TV prank condemned
The TV show Candid Camera provoked a national controversy on this day in 1963, with a prank that was ‘in the worst possible taste’ (The Times) and showed the British to be ‘a nation of potential collaborators’ (Daily Herald).
The idea came from a groundbreaking experiment by the psychologist Stanley Milgram at Yale University. This would achieve word-wide notoriety with the publication of his findings later that year, but at the time it remained largely unknown.
Milgram’s experiment showed that subjects were prepared to administer electric shocks to a third party, if ordered to do so by a person in authority. When reassured that they would not be held responsible, the subjects delivered increasingly severe shocks, even when the person receiving them could be heard screaming in pain and warning that he suffered from a heart condition.
Candid Camera’s version differed in several important ways. The setting was now a police station, and members of the public were asked to help with a trial run of a ‘new interrogation machine’. They were informed that the person receiving the shocks was a ‘nasty piece of work we’ve had our eye on for some time’, and told they would be ‘doing society a favour’.
Most declined to take part, but a minority volunteered with obvious enthusiasm. A librarian called Anthony Seaton repeatedly turned the knob to the ‘danger’ level without being asked to do so, and others clearly relished the role of torturer.

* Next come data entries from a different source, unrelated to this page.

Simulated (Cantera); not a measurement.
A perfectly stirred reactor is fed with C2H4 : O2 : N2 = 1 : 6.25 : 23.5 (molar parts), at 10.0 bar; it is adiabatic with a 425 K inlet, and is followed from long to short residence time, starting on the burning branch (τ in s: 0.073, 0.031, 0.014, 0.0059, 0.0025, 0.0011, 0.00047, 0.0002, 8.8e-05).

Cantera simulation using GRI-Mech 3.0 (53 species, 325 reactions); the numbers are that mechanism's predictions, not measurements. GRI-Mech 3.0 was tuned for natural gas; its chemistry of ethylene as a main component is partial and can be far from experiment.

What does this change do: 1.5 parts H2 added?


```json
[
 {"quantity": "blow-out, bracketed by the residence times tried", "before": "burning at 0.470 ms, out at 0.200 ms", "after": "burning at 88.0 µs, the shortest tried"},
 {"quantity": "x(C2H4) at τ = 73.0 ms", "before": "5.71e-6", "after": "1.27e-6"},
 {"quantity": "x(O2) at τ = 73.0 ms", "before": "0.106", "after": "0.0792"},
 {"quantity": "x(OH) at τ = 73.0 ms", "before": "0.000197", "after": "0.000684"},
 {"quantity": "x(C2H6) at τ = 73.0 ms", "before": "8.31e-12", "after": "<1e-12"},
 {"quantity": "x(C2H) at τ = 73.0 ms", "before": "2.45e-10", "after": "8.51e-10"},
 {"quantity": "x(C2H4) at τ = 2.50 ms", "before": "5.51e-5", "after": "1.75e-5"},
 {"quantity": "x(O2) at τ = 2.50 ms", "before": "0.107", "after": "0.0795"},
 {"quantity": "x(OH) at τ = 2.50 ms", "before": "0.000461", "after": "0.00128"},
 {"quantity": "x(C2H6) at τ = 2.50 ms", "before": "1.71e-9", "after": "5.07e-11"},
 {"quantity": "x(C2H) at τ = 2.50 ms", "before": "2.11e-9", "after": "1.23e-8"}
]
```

The moment for which the show will be forever remembered came when Ethel Meade, an otherwise perfectly ordinary pensioner, offered to kill the suspect ‘by accident’. This became one of the most requested clips in the history of British television, and remains a YouTube stable to this day. Meade became something of a celebrity, and even appeared in a humorous advertisement for Shok-Gard electrical tape. She was struck by lightning in 1968, but survived her injuries and went on to live for another twelve years.